Dialogue with Social Media Guru Prof. Jonathan Sullivan

Jonathan Sullivan

Prof. Jonathan Sullivan is the editor of Nottingham’s China Policy Institute blog. He is widely known as a scholar highly active on social media. One rarely finds a professor who is so enthusiastic about having dialogues with scholars, students, journalists and China observers on a daily basis. Prof. Sullivan is coming to Helsinki to give a guest lecture on “The Importance of Engagement: Understanding In and Out of the Academy” on May 13 (10-12 am, Room A205, Unioninkatu 38). Before his visit, here is our Q&A with him!


 

Question 1: Can you tell us a bit about Nottingham’s China Policy Institute blog?

The CPI blog was launched in 2012, and I took over the editorship in Feb 2013. The readership in 2012 was 30K for the year, but after I took it over it increased to 100K and now it is about 150K per year. I also expanded the range of topics covered and reached out to external contributors across all continents. In the past year we had about 350 different contributors–mainly scholars, and located across the world.

In the past year we have published special issues of the blog around the following themes:

  • Food (historical perspective, health, food safety, obesity in China…)
  • Languages in China (bilingualism and English schools in China)
  • Fashion (textile industry, emerging Chinese brands…)
  • Christianity in China
  • Chinese journalism
  • China and Italy
  • Climate Change
  • Confucianism and politics
  • China and the Middle East
  • Chinese art market
  • China and North Korea
  • Enduring themes of Chinese propaganda
  • How technology is changing China and its engagement with the world
  • Perspectives on Chinese education
  • Urbanisation
  • Xi’s visit to the UK
  • Tourism
  • Legal System
  • Xinjiang and Tibet
  • China and Russia
  • Soft Power
  • e-commerce
  • China Africa Summit
  • Energy policy
  • Gender issue
  • Internal migration
  • Xi & USA
  • CCP & KMT
  • WWII in Asia
  • LBGT and HIV/AIDS
  • News media
  • Anti-corruption Campaign
  • The Internet
  • Taiwan’s elections

The blog is part of my overall social media operation–I run the CPI Twitter and FaceBook feeds, and incorporate it into my own Twitter feed. It is part of my own “personal brand building” through my work with the media and growing my digital footprint. Some of these themes are developed in my papers on China scholars and the media & China scholars and Twitter.

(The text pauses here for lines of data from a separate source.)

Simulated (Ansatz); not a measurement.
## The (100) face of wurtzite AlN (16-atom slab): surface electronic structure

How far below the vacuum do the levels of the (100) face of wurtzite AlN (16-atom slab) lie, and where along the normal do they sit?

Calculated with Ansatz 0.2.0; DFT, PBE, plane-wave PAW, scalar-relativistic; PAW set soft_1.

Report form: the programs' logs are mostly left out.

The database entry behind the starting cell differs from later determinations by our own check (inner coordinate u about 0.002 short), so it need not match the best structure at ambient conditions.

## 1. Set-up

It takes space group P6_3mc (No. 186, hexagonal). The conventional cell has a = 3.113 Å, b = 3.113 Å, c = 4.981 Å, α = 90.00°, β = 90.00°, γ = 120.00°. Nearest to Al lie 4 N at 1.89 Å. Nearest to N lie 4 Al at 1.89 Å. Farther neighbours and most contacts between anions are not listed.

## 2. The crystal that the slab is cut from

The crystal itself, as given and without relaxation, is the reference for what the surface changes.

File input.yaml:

Question 2: What do you plan to do in Finland/Helsinki?

In my guest lecture I want to approach external engagement in the China field from three angles:

1) by establishing the need for China experts to engage outside the academy by looking at biases in western media coverage;

2) by establishing a rationale for individuals to use the media and a digital profile to build recognition for their research and a personal brand; and

3) to look at how individuals and China related institutions can use external engagement in practical way to increase their visibility and impact inside and outside the field of China Studies.

Besides this lecture, I am happy to talk with students or other audiences about my two current research projects, on Taiwanese politics and Chinese celebrity.

I am also looking forward to interacting with Finnish academic colleagues and establishing links with China scholars in the country–which I have not had the pleasure of visiting before.